Simplifying Algebraic Fractions: Solve 27x : (3y/2x) - (x² - 3y) + (3/x) : (4y/5)

To solve this problem, we'll perform these steps:

• Step 1: Simplify the division operations in the given expression.
• Step 2: Simplify and combine the resulting terms into a singular expression.
• Step 3: Compare the simplified expression to multiple-choice options and select the correct one.

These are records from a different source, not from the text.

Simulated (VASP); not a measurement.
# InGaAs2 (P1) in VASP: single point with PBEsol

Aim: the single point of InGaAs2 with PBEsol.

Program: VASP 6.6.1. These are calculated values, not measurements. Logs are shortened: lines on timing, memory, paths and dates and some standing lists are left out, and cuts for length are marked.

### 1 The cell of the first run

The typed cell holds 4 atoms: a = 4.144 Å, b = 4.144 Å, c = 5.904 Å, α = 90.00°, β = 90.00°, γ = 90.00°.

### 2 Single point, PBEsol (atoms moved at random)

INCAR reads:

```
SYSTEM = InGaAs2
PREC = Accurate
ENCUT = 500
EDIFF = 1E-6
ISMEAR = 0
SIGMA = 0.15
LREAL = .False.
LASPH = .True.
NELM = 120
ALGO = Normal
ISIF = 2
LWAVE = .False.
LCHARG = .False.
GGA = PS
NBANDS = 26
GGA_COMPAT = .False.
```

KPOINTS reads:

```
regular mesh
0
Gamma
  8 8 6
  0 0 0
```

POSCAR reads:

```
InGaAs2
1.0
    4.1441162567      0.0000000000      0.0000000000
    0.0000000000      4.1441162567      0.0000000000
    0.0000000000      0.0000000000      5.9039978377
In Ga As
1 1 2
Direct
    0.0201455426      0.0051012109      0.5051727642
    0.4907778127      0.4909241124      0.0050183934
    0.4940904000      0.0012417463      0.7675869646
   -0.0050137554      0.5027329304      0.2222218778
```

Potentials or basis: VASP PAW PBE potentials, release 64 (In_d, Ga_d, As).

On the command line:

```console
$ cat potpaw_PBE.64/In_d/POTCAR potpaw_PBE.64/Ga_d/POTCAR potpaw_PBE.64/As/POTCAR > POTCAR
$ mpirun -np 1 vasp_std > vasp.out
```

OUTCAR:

Let's work through the steps:
Step 1: Simplify each division operation:
- The expression $27x:\frac{3y}{2x}$ becomes $27x \times \frac{2x}{3y} = \frac{54x^2}{3y} = \frac{18x^2}{y}$.
- The expression $\frac{3}{x}:\frac{4y}{5}$ becomes $\frac{3}{x} \times \frac{5}{4y} = \frac{15}{4xy}$.

Step 2: Perform the subtraction operation:
We have: $\frac{18x^2}{y} - (x^2 - 3y) + \frac{15}{4xy}$.
Simplifying the subtraction ($-(x^2 - 3y)$ becomes $-x^2 + 3y$), we have:
$= \frac{18x^2}{y} - x^2 + 3y + \frac{15}{4xy}$.

Step 3: Choose the correct multiple choice:
The simplified expression is $\frac{18x^2}{y} - x^2 + 3y + \frac{15}{4xy}$.
Comparing this expression to the provided options, the correct choice is:
Option 4: $\frac{18x^2}{y} - x^2 + 3y + \frac{15}{4xy}$.

Therefore, the solution to the problem is $\frac{18x^2}{y} - x^2 + 3y + \frac{15}{4xy}$.